The Vandenberg Coalition, founded by former Trump administration officials, made the recommendation today.
Conservative foreign policy experts are urging President Trump to move U.S. Central Command’s forward headquarters from Qatar, in response to the Gulf country’s alignment with Iran and Hamas.
The Vandenberg Coalition, founded by former Trump administration officials, made the recommendation today, in a new report that outlines how the president could build on the hawkish Middle East policies he advanced in his first term and reverse the Biden administration’s “failed policies.”
Carrie Filipetti, Vandenberg’s executive director and an official in the State Department during Trump’s first term, said that policy recommendations were crafted by a group of experts that included several former officials from Trump’s first administration who worked on Middle East issues.
“We really wanted to articulate a strategy that could be implemented by any administration that would understand how to recognize our resource limitations but also reestablish deterrence by broadening our partnerships, by expanding our relationship with Israel and other allies, and by making it clear what the consequences for negative activity are,” Filipetti told National Review.
The Vandenberg report urges a tough stance toward Iran and its proxies, including that the new administration reimpose its “maximum pressure” sanctions campaign and enforce oil sanctions that critics have accused the Biden administration of failing to enforce.

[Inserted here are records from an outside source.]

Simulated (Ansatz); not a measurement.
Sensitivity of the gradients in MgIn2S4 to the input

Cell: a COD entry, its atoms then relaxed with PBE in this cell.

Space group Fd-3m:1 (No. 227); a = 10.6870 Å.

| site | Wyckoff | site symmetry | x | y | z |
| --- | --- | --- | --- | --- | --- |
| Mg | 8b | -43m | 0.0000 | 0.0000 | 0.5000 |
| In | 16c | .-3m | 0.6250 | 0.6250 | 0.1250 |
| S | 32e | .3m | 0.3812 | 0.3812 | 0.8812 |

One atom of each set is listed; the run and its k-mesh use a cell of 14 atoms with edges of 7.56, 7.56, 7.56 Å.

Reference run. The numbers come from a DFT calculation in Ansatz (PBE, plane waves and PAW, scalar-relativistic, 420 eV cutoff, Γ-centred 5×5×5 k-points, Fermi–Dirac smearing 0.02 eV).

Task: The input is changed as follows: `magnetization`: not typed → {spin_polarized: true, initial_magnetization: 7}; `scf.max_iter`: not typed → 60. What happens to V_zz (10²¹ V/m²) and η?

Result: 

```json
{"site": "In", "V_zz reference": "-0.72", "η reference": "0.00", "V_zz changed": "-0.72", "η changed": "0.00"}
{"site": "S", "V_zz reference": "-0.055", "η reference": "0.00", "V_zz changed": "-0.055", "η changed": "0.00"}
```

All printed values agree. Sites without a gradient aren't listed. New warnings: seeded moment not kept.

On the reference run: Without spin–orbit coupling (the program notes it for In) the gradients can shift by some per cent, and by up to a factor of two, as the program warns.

The Central Command (CENTCOM) area of responsibility covers parts of the Middle East, Central Asia, and South Asia, and it is headquartered in Tampa, Fla. The command’s forward headquarters, though, is located at Al Udeid Air Base in Qatar.
During the Biden administration, the U.S. designated Qatar a major non-NATO ally and signed a ten-year extension of the basing agreement for Al Udeid.
While Qatar has been an intermediary between Hamas and the U.S. and Israel during negotiations surrounding the hostage-release deal, supporters of Israel in Congress question the Gulf emirate’s longstanding role as a host to top Hamas leaders and its close ties to Iran.
“With much better friends like the Saudis, Washington no longer needs to tolerate destabilizing Qatari behavior,” the Vandenberg report argues.
“Al Udeid is too close to Iran and too far from Asia for the U.S. military to deal effectively with the Iranian and Chinese threats,” the report states, explaining its proposal that the base be moved out of Qatar. “There are other possible bases in the region that are safer.”
The Vandenberg Coalition also called on the Trump administration to revoke Qatar’s major non-NATO ally designation.
“A lot of this is about how can we make it clear that we’re finally back with an administration where there are consequences for doing things that are against American interests,” Filipetti said. “That is not something that the region has heard for the last four years.”
The report also details steps that the administration could take to rein in antisemitism and anti-Israel bias at the U.N., including by exerting more pressure on the organization as it makes personnel decisions and drastically cutting funding for the U.N.’s peacekeeping mission in southern Lebanon while also pushing reforms that give it more authority to counter Hezbollah’s violations of Security Council resolutions.